Tom’s search, however, did yield increasingly long and increasingly promising partials. He found four further 2-cells-away near-misses, but no 1-cell-away or perfect solution, and statistical analysis (modelling the distribution of errors as a Poisson distribution) suggested that we would need another 2 years of searching to find a result.

9th February: a phoenix from the ashes of pessimism

On 3rd February, Oscar Cunningham cast doubts on the efficacy of his search program for finding a knightship, remarking the following:

I’m under the impression that programs called -find are just much better at finding ships than programs called -search. Is that true? If so then there’s not much point looking for a knightship with LLS.

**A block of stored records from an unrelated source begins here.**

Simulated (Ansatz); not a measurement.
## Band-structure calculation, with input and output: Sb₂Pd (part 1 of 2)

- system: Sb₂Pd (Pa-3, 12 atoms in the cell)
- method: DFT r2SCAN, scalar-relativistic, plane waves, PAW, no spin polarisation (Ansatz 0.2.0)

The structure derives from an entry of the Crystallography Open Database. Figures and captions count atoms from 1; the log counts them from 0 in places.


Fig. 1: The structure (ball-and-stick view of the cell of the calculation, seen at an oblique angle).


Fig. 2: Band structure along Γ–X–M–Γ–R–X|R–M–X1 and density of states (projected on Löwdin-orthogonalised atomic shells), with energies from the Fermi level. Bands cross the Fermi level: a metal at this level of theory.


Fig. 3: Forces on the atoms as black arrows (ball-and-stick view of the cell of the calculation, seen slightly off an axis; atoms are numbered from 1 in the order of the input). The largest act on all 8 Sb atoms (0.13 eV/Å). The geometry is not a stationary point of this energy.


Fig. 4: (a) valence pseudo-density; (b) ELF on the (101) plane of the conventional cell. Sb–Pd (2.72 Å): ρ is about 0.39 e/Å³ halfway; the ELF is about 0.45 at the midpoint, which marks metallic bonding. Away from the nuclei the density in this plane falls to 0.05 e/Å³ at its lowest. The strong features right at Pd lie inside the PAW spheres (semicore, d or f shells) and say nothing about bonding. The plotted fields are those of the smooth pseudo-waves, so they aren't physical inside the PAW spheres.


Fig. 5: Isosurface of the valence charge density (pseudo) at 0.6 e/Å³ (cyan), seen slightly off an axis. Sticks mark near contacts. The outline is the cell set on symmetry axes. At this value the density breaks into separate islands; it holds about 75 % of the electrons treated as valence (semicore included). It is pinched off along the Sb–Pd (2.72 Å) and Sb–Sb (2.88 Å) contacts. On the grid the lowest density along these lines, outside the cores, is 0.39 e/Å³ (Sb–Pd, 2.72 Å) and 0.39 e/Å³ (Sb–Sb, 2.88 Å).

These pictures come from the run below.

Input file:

He was referring to David Eppstein’s gfind search program, which conducts a depth-first row-by-row brute-force backtracking search. This, and its descendants, have been responsible for the vast majority of new spaceships discovered in cellular automata. David Eppstein wrote a paper detailing the methodology, which I suggest reading before proceeding with this post. (If you’re impatient, then take a cursory glance now and read the paper properly later.)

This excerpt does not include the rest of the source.